- About Us
Raplee to seek Kent City Council seat as write-in candidate against Sharp, Stober
Debbie Raplee is running as a write-in candidate for the Kent City Council to give voters a "reasonable alternative" over Ken Sharp and Bailey Stober.
Raplee served eight years on the council before losing in the 2011 general election to Bill Boyce.
"I'm the only reasonable alternative for that position," Raplee said during a Monday phone interview. "There are legal issues with one (Sharp) and eligibility issues for the office with the other (Stober). I have the experience and knowledge and am familiar with city government."
Raplee said she decided last week to run as a write-in candidate. She will file Tuesday with King County Elections, a few days ahead of the Friday deadline for write-in candidates. Raplee won't be in the Voters' Pamphlet or have her name on the ballot. But voters have the option to write in a name rather than fill out the oval next to a name.
King County Elections mails out ballots Wednesday. Voters must postmark their ballots by election day Nov. 5 to have their ballot counted.
Raplee, a Boeing staff analyst for nearly 35 years, said people asked her to run because they didn't like the options of Sharp and Stober with so many questions about each candidate.

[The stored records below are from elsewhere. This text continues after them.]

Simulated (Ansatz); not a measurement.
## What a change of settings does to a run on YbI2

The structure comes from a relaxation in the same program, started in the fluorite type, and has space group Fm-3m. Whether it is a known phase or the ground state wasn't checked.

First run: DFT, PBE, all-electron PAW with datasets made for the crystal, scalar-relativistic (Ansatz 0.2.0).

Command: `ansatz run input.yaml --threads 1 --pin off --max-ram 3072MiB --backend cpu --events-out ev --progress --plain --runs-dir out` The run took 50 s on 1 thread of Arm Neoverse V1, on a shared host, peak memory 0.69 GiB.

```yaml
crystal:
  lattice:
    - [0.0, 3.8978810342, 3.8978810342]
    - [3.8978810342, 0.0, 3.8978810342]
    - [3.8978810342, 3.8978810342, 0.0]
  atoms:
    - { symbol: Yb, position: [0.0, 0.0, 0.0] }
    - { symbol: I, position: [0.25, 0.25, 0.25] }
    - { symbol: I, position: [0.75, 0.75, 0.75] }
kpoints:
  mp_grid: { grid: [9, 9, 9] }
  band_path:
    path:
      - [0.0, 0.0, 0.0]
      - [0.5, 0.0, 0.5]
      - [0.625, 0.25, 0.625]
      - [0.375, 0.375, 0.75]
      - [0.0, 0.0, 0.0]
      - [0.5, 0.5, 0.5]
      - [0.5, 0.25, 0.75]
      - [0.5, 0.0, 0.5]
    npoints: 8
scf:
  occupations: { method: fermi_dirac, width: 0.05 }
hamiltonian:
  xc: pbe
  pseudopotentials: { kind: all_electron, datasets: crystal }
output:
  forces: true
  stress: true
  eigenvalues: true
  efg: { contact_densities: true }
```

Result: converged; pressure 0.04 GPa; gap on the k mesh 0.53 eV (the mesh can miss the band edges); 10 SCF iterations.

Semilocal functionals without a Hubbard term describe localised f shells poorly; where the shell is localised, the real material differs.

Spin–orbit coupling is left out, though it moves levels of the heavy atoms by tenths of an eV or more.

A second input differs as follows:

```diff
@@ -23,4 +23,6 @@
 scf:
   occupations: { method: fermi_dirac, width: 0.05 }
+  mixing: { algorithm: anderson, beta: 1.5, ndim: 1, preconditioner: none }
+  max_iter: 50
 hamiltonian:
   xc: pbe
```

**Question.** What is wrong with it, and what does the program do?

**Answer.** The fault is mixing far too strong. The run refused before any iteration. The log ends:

Sharp faces first-degree theft charges filed by King County prosecutors against him for allegedly stealing $297,500 from his 93-year-old mother's bank account. Sharp pleaded not guilty to the charges on Aug. 29 in King County Superior Court. He is scheduled to return to court Nov. 20.
Rumors about whether Stober lived in Kent for a year prior to filing for office also helped Raplee decide to enter the race. She said she understands that Stober lived in Renton at some point during the past year. State law requires city council candidates to live in a city for a full year before they can run for a city office.
"People need someone dependable and that they can trust," Raplee said.
Stober has denied any residency violations.
"I've been a resident of Kent for years," Stober said during an earlier interview. "Haven't gone anywhere and don't plan on it soon."
Stober didn't expect Raplee to enter the race.
“I am surprised to hear that Debbie Raplee is interested in running for the Kent City Council," Stober said in a Monday email. "When I spoke with her earlier this year she said she had no interest in local politics or returning to the Council. Since she lost her last election she hasn’t participated in any community organizations or activities that I am aware of."
Boyce, a former Kent School Board member, received 60.4 percent of the vote two years ago against Raplee.
"Over 60 percent of Kent’s population voted for her opponent in the last election and I respect their choice and am willing to bet given the chance they will make the same decision," Stober said. "I welcome Debbie to the race and wish her the best of luck.”
Raplee said she has campaign supporters who will help her put up signs and send out mailers to spread the word that she's running for the council.
"I have name familiarity," she said. "But I don't have the exposure of the other two. There is not a lot of time for door belling."
Despite the late entry to the race, Raplee likes her odds of winning.
"I think my chances are pretty good," she said.
Raplee said she would see if she could get on the agenda for the final scheduled candidate forum in Kent. The Kent Black Action Commission hosts a debate for mayoral, City Council and school board candidates from 6:30 to 8 p.m. Friday, Oct. 18 in the Kent Commons' Green River Room, 525 Fourth Ave N.
Sharp received 41 percent of the vote to win the August primary election. Stober had 29.6 percent to edge out Barbara Phillips (28.7 percent) for second. Only the top two vote getters in the primary advance to the general election.
Sharp has not yet responded to inquiries for his reaction to Raplee entering the race.